Humans learned how to control fire sometime between 400,000 and a million years ago. Not only did that revolutionize early diets and keep predators at bay, but controlling fire also extended the day and altered circadian rhythms by interfering with melatonin production and allowing our ancestors to stay awake. Decades of work with Africa’s Kalahari Bushmen suggests nighttime conversations allowed early hunter-gatherer societies to participate in social interactions—without interfering with economically productive activities—which led to the development and strengthening of cultural institutions. The work was published in Proceedings of the National Academy of Sciences this week.
To investigate how people use evening hours in hunter-gatherer societies, Polly Wiessner from the University of Utah recorded activities and conversations among the Ju/’hoansi (or !Kung) Kalahari Bushmen of Botswana and Namibia during both daylight and night hours. (Exclamation marks, slashes, and apostrophes represent click sounds in their language.) Some 4,000 !Kung Bushmen live in the Kalahari Desert today, and on most nights, they hold firelight gatherings in groups of up to 15 people. Each family has a hearth, but people often converge at a single fire at night.
“We can’t tell about the past from the Bushmen,” Wiessner explains in a news release. “But these people live from hunting and gathering. For 99 percent of our evolution, this is how our ancestors lived. What transpires during the firelit night hours by hunter-gatherers? It helps answer the question of what firelit space contributes to human life.” Stories and gifts, she says, were the original social media.
Wiessner analyzed conversations involving at least five people from two sets of data: notes on 174 daytime and nighttime conversations from 1974, as well as digital recordings of 68 firelight stories from the 1970s (and retold between 2011 and 2013), which were transcribed by Bushmen.
Her findings show that 75 percent of daytime conversations involved economic discussions (such as hunting for meals) or gossip and complaints that helped regulate social relations (like premarital customs and extramarital affairs). By contrast, nighttime conversations steered away from tensions and worries of the day and centered instead on singing, dancing, and storytelling—together, these comprised 81 percent of firelight time.
Nighttime topics centered on virtual communities made up of people living far away, traditional myths, and beings in the spirit world. Healers go into trances and “travel to god’s village and communicate with the spirits of deceased loved ones who are trying to take sick people away,” Wiessner says. All these firelit activities helped reinforce traditions, promote harmony and equality, and spark the imagination.

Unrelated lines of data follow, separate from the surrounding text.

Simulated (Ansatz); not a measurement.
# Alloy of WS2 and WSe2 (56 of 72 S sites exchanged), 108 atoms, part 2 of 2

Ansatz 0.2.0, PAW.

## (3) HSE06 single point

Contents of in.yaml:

Firelight hours for early human societies, her findings suggest, may have helped develop human cognitive capacities for transmitting cultural practices and norms, understanding others, and extending cooperation beyond camp limits.
“There is something about fire in the middle of the darkness that bonds, mellows and also excites people. It’s intimate,” Wiessner says. “Nighttime around a fire is universally time for bonding, for telling social information, for entertaining, for a lot of shared emotions.”